The Mystic massacre took place on May 26, 1637 during the Pequot War, when Connecticut colonists under Captain John Mason and their Narragansett and Mohegan allies set fire to the Pequot Fort near the Mystic River. They shot anyone who tried to escape the wooden palisade fortress and killed most of the village in retaliation for previous Pequot attacks. The only Pequot survivors were warriors who had been with their sachemSassacus in a raiding party outside the village.
Background
The Pequots were the dominant Indian tribe in the southeastern portion of Connecticut Colony, and they had long competed with the neighboring Mohegan and Narragansett tribes. The English and Dutch Colonists established trade with all three tribes, exchanging European goods for wampum and furs. The Pequots eventually allied with the Dutch Colonists, while the Mohegans and others allied with the English Colonists. A trader named John Oldham was murdered and his trading ship looted by Pequots, and retaliation raids ensued by Colonists and their Indian allies; the Pequots responded in kind, erupting into the Pequot War. According to Katherine Grandjean, the Great Colonial Hurricane of 1635 damaged the corn and other crop harvests of that year, making food supplies scarce and creating competition for winter food supplies. This in turn increased the tensions between the Pequots and Colonists who were ill-prepared to face periods of famine.
Massacre
The Connecticut towns raised a militia commanded by Captain John Mason consisting of 90 men, plus 70 Mohegans under sachems Uncas and Wequash. Twenty more men under Captain John Underhill joined him from Fort Saybrook. Pequot sachem Sassacus, meanwhile, gathered a few hundred warriors and set out to make another raid on Hartford, Connecticut. At the same time, Captain Mason recruited more than 200 Narragansett and Niantic warriors to join his force. On the night of May 26, 1637, the Colonial and Indian forces arrived outside the Pequot village near the Mystic River. The palisade surrounding the village had only two exits. The Colonial forces attempted a surprise attack but met stiff Pequot resistance. Mason gave the order to set the village on fire and block off the two exits, trapping the Pequots inside. Those who tried climbing over the palisade were shot; anyone who succeeded in getting over was killed by the Narragansett fighters.

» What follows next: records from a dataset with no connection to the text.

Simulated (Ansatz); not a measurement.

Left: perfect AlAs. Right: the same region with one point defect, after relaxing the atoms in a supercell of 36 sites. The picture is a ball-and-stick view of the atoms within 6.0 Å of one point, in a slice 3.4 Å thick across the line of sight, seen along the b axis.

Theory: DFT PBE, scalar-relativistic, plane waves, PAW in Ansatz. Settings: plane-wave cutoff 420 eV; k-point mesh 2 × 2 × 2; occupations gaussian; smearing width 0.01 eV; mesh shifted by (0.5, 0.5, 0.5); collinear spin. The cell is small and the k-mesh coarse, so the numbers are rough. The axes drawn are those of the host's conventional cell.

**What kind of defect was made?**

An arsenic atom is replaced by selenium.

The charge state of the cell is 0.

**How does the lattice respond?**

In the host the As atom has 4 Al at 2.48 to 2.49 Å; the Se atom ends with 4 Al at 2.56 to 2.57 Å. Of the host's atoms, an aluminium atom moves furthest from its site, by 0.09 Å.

described the scene and his participation: "Captaine Mason entring into a Wigwam, brought out a fire-brand, after hee had wounded many in the house, then he set fire on the West-side where he entred, my selfe set fire on the South end with a traine of Powder, the fires of both meeting in the center of the Fort blazed most terribly, and burnt all in the space of halfe an houre; many couragious fellowes were unwilling to come out, and fought most desperately through the Palisadoes, so as they were scorched and burnt with the very flame, and were deprived of their armes, in regard the fire burnt their very bowstrings, and so perished valiantly: mercy they did deserve for their valour, could we have had opportunitie to have bestowed it; many were burnt in the Fort, both men, women, and children, others forced out, and came in troopes to the Indians, twentie, and thirtie at a time, which our souldiers received and entertained with the point of the sword; downe fell men, women, and children, those that scaped us, fell into the hands of the Indians, that were in the reere of us; it is reported by themselves, that there were about foure hundred soules in this Fort, and not above five of them escaped out of our hands."
Stephen Katz and Michael Freeman argued in The New England Quarterly during the emergence of the modern Pequot tribe in the 1990s as to whether or not the incident constituted genocide, with Katz arguing that it did not and Freeman arguing that it did. The book Genocide and International Justice by Rebecca Joyce Frey lists the incident as genocide, as does the book An American Trilogy: Death, Slavery, and Dominion on the Banks of the Cape, by Steven M. Wise. Wise notes that Captain John Underhill justified the killing of the elderly, women, children, and the infirm by stating that "sometimes the Scripture declareth women and children must perish with their parents... We had sufficient light from the Word of God for our proceedings."
Aftermath
Estimates of Pequot deaths range from 400 to 700, including women, children, and the elderly. The Narragansetts were shocked and returned home in disgust. The massacre effectively broke the Pequots, and Sassacus and many of his followers were surrounded in a swamp near a Mattabesset village called Sasqua. The battle which followed is known as the "Fairfield Swamp Fight", in which nearly 180 warriors were killed, wounded, or captured. Sassacus escaped with about 80 of his men, but he was killed by the Mohawks, who sent his scalp to the colonists as a symbol of friendship. The Pequot numbers were so diminished that they ceased to be a tribe in most senses. The treaty mandated that the remaining Pequots were to be absorbed into the Mohegan and Narragansett tribes, nor were they allowed to refer to themselves as Pequots. In the later 20th century, alleged Pequot descendants revived the tribe, achieving federal recognition and settlement of some land claims. Some 500-1000 women and children were shipped into slavery in Barbados on the Sea Flower slave ship that mostly plied the African slave trade. Ship was captained by John Gallop. The massacre was featured in the History Channel series 10 Days That Unexpectedly Changed America.